Select Committee on Education and Employment Minutes of Evidence

Examination of Witnesses (Questions 60 - 79)



  60. Is it particularly beneficial, do you think, to those sorts of pupils at that age who have not, as you say they should have, acquired these basic skills?
  (Mr Tomlinson) The schools are using it for cohorts of pupils for whom the full national curriculum is not seen as the most appropriate experience and they therefore are getting a certain part of it disapplied to enable them to take roughly about 20 per cent of the curriculum time to occupy the work-related courses. That is what is happening in a number of schools. And increasing numbers of schools would wish to do this.

  Chairman: Thank you for that point. We will move on now to pupil behaviour.

Charlotte Atkins

  61. Have you seen improvements in pupil behaviour, either at the primary or early secondary level, over the last three or four years?
  (Mr Tomlinson) We were seeing improvements up to 1999-2000. On the evidence coming from inspections from 1993-94 onwards behaviour was steadily—not dramatically, but steadily—improving. The preface to saying that, of course, is that the vast majority of our schools are orderly establishments where people respect each other and people respect property. I think we must not get it out of context. But for this year 1999-2000 was the first time that inspectors had reported an increase in the proportion of secondary schools where behaviour was less than satisfactory. It was largely centred upon latter stages of Key Stage 3; that is, round about pupils of 13 or 14.

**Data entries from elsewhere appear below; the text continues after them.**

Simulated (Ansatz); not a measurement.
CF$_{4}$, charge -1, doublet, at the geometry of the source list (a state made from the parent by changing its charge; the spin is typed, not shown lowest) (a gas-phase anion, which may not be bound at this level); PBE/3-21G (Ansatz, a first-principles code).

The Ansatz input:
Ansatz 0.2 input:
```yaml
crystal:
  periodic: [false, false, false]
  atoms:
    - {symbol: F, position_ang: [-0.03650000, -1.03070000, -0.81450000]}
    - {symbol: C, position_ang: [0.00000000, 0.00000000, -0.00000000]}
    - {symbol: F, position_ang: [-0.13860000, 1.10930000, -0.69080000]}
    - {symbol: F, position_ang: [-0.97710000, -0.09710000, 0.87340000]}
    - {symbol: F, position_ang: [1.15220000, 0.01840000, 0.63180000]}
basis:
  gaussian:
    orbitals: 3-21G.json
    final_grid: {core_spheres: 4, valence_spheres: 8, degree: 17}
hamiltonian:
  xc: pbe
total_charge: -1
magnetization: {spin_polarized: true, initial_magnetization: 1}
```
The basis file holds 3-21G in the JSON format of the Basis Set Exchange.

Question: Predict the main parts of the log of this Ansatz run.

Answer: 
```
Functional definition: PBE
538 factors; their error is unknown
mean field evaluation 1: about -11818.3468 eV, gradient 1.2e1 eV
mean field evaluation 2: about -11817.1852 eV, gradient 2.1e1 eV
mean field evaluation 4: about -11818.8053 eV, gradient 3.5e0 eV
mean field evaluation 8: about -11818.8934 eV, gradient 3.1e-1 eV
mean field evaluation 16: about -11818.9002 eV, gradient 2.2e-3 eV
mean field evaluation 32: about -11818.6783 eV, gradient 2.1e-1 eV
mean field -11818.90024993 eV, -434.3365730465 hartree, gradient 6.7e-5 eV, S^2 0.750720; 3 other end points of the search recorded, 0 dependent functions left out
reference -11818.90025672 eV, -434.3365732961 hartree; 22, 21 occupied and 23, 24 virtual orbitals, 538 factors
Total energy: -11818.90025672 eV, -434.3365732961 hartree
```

  62. Do you see a differential between those schools that have a formal behaviour policy, which is taken on board by pupils, parents, governors, teachers and, more importantly or just as importantly, classroom assistants and also lunchtime supervisors right the way through the school? Have you done any work on schools which have introduced a behaviour policy which is an all-school behaviour policy?
  (Mr Tomlinson) Yes. Last month we published a report on improving attendance and behaviour in secondary schools which was a report that looked in detail at ten schools where exclusions and behaviour-related issues were a major concern. This was a follow-up to the Social Exclusion Unit's request to us. We also included a further 80 schools that we visited. So the report details what was happening in those schools. Essentially, a number of features were found to be effective. One was—and above all else—a clearly understood policy with regard to behaviour, and understood not just by the pupils but understood and supported by the parents. The parents play a crucial part in this. Where that policy was consistently applied at all times by all staff, whether temporary staff or permanent staff, then behaviour was improved, exclusions fell and, not surprisingly, the achievements of pupils rose. One of the surprising things we found was that it was rarely the case in schools that data on absence and behaviour was seen to have a direct link to attainment, and talking to parents and children about "If this continues it will have the following effect . . . It is there for you to see" has a considerable effect. That was one thing, the whole issue of tackling absence, authorised or unauthorised, very speedily: first morning response, or schools, for example, that gave pagers to parents whose children were not regular attenders where the parents had with all honesty sent their children off to school expecting them to arrive—the parent getting a pager ring saying, "You are going to have to contact the school," they know what they are going to have to contact them for. That relationship then between school, parent and pupil was beginning to have an effect as well.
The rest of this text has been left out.